How to find the most activated part of the feature matrix that activated LSTM

Hi Pytorch Community,

I am trying a CNN + LSTM model, using CNN for feature extraction and then passing sequences of the features to LSTM for classification, CNN is trained separately and just used as a bottleneck layer.
I am mainly trying to find how the class activation heat map changes as frames are passed to an LSTM.

So if I have a 53x1024 matrix where 53 is the sequence length, how do I find which part of this matrix or which part of each of the vectors in the 53 length sequence activated the LSTM + MLP part (lstm has 1000 hidden dim and MLP part is nn.Linear(1000,15) where 15 is the number of classes)
After I find this I thought maybe I’ll do visual back prop through the CNN using these most activated parts as a binary map.

Hi Gabriel,

a starting point can be the gradient of the score (or the cross entropy with the predicted label, but that might run into saturation issues) by LSTM input (see Image-Specific Class Saliency Visualisation in Simonyan et al.: Deep inside conv networks. You can compute the gradient by using torch.autograd.grad.

Best regards


Thank you for your response Tom!
Just to be clear, psuedo-syntactically this would be passing my feature vector to the lstm classifier, finding the class score before the logsoftmax, backwarding this score to the network(which is a 53x15 dim matrix) using .backward(score).

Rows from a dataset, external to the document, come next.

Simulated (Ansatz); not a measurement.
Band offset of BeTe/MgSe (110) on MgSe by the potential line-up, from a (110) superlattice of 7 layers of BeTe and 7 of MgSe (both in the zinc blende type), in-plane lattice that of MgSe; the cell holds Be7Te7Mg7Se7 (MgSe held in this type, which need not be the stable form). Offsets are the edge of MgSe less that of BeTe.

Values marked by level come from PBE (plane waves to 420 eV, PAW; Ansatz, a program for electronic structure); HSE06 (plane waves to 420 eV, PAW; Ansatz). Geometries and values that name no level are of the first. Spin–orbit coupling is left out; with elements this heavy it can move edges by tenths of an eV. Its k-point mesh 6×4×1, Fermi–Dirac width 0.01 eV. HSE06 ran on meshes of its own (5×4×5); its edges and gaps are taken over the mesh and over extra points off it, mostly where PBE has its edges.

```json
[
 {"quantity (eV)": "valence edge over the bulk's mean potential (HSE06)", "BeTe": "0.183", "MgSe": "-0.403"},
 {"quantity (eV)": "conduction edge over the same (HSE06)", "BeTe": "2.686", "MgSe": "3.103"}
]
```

Then using this, I would find the maximally activating points in the feature vector, perhaps use this as a binary encoded mask and backward each of those vectors (since a single vector represents an image) through my CNN for all images(vectors in the 53 length sequence)

Is that right ?

I would probably use the torch.autograd.grad function.
Say you have the inputs to the LSTM as features (if you don’t train anymore and want to have grads, you would need to re-wrap it as features_needing_grad = Variable(, requires_grad=True) or so) and the score of the predicted class as score[i], you should be able to do

grads = torch.autograd.grad(score[i], features_needing_grad)

and use these gradients.

Best regards


Sounds good, one question though - So during training for example for a 53 length sequence feature matrix my ground truth was 53 length long.

During testing when I pass a 53 length sequence, the output of the network wont be the same class throughout, it may be that the first 16 outputs for the sequence was of class ‘A’ and the next 37 were of class ‘B’, for my final result I take the majority vote of these predictions.

So in the case of taking gradients, conceptually what would be done ? Should I take the derrivative of the output[class_A_idx] wrt the input, slice it so that I only have the first 16 feature vectors and concatenate with derrivative of the rest ?

The whole reason why I want a such a saliency map is that I want to see if the transient ‘heat map’ of the first 16 frames would gradually converge to the ‘steady state heat map’ of a training video belonging to class B

this returns a runtime error : One of the differentiated Variables appears to not have been used in the graph.

I did

img_tensor = transforms.Compose(...)(numpy_img.transpose(1,2,0))
out = densenet(Variable(img_tensor.unsqueeze(0).cuda(),requires_grad=True))
out = out.view(-1)
grads = grad(out[1],Variable(,requires_grad=True))

where out is a 7 dim variable which is the output of the network, and img_tensor_input is a (1,3,224,224) tensor

Only Variables are tracked, so you want to wrap it once.

img_tensor = transforms.Compose(...)(numpy_img.transpose(1,2,0))
img_tensor = Variable(img_tensor.cuda(),requires_grad=True)
out = densenet(img_tensor)
out = out.view(-1)
grads = grad(out[1],img_tensor)

or somesuch.

Best regards


1 Like

How might one fix this in 0.4 when the difference between a tensor and variable is no longer explicit?

Either use x = torch.tensor(x, requires_grad=True) (also works with other factory functions = things returning tensors) or use my_tensor.requires_grad = True (if it throws an error or doesn’t work, go back to one). The key here is to impose the requires_grad on a leave node that does has not been used in calculation yet.

Best regards


P.S.: But on the original topic of the “most activated part of the feature matrix”: I think that gradient does not work terribly well for that due to the tanh nonlinearities have low gradient when they activate strongly (the gradient is small - known as saturation in the training context, bites here, too). There are people proposing a different relevance propagation that has “skip the nonlinearities during backward” as a key ingredient . In fact, I might have a demo of that in PyTorch to share in a while.